The United States Constitution currently has 27 amendments, but author John Thompson has an idea for another one.
He’ll discuss it with his Brown Bag, called “Freedom of the Imagination: The 28th Amendment,” at 12:15 p.m. Friday on the front porch of the Literary Arts Center at Alumni Hall.
Thompson is a novelist who writes for adults as well as younger audiences with his Felony Bay series. The second installment of the series, Disappearance at Hangman’s Bluff, was published in 2014. In addition to his writing, he’s served as a school headmaster and community activist, which explains his interest in his Brown Bag topic.
“It’s really about where we’re going as a nation in terms of literacy and how important it seems to be in the overall educational environment right now,” Thompson said. “I think it’s not only a right for people to be literate; I think it’s also an obligation to be literate.”
Thompson said part of his interest in the subject of literacy and imagination came from reading the book of a friend of his, Ted Dintersmith. Dintersmith co-wrote Most Likely to Succeed: Preparing Our Kids for the Innovation Era with Tony Wagner. The book describes what the two authors “discovered as they talked to employers of what we’d call the ‘growth economy’ in America,” Thompson said.
The general consensus they found, Thompson said, was that those employers wanted people who were able to solve problems collaboratively and creatively, not just memorize and recite information.
The issue, Thompson said, is that America’s traditional educational model tends to focus on memorization as a means of learning.
“It’s a model that was put together by Andrew Carnegie and some other industrialists in the late 1800s, and it’s still functionally pretty much unchanged,” Thompson said. “And it emphasizes memorizing large batches of information. What’s been discovered in scientific studies is that people retain about 18 to 30 percent of all that information they learn, and forget the rest if they don’t use it every day.”
Thompson said the internet has made memorization less important, but the American education system still tends to favor methods of learning that focus on repetition rather than creativity.
“(My lecture’s) called ‘Freedom of the Imagination’ because creativity and flexibility come from developing your imaginative skills,” Thompson said. “Your ability to memorize stuff doesn’t build those skills. And one of my concerns is that simply emphasizing STEM education insufficiently focuses on building imaginative skills in our students.”
For Thompson, he said it all comes back to Thomas Jefferson’s idea that “an educated citizenry is a vital requisite for our survival as a free people.”
It’s an old idea, but Thompson said it has particular relevance in America’s current political climate.
“What you see today is such division in our country, so much rancor and so much disdain for the ‘other’ — and that, to some degree, is a hallmark of illiteracy,” Thompson said. “People have insufficient knowledge and insufficient experience with people who think differently from them.”
Thompson said this ties back directly to reading and literacy, which allows people to experience the world in a way that’s unfamiliar to them. It’s especially important for young readers, he said, because children who aren’t exposed to people from different experiences are likely to think of difference as “gross” or “weird.”
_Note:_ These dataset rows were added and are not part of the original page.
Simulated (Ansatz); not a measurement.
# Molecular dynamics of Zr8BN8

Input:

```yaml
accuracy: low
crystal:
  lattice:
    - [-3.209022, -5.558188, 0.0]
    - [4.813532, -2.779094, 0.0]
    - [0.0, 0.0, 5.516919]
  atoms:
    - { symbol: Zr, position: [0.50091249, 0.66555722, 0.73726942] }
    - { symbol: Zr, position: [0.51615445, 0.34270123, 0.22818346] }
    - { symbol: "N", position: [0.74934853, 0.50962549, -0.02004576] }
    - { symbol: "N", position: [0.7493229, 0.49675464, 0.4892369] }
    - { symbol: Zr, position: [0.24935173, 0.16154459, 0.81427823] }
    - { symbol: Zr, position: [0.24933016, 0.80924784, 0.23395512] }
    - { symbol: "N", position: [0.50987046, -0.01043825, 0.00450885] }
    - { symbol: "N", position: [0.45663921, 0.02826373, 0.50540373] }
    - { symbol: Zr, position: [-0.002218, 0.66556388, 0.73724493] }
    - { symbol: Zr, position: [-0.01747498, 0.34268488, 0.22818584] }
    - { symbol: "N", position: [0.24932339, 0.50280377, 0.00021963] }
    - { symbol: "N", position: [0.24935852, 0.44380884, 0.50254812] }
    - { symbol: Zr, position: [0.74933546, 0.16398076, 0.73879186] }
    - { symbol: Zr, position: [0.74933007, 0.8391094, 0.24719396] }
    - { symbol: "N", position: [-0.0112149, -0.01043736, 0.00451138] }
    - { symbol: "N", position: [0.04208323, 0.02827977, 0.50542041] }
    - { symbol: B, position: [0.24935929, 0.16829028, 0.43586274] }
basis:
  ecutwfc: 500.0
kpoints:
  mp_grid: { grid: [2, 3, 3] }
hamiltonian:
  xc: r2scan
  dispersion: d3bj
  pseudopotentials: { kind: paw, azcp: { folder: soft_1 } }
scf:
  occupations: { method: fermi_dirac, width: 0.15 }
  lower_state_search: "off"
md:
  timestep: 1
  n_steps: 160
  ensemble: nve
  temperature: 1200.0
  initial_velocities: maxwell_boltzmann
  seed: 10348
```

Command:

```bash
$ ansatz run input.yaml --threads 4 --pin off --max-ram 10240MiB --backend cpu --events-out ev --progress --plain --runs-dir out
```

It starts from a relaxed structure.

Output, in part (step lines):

An emphasis on literacy and imagination “teaches them to broaden their horizons, even if they can’t travel to places and see people face to face who are very different from who they are,” Thompson said.
Thompson said he hopes his audience will keep this in mind after his lecture, and think of ways they can get involved. Until this week, he hadn’t been to Chautauqua Institution before, but Thompson said it seems to have the kind of crowd that cares about the world.
“The only defense we have is to expose people to a broader world,” Thompson said. “And literature is the most easily guaranteed way to do that. Not everybody can go to Europe or New York City and learn to accept difference, but we can do it through literature.”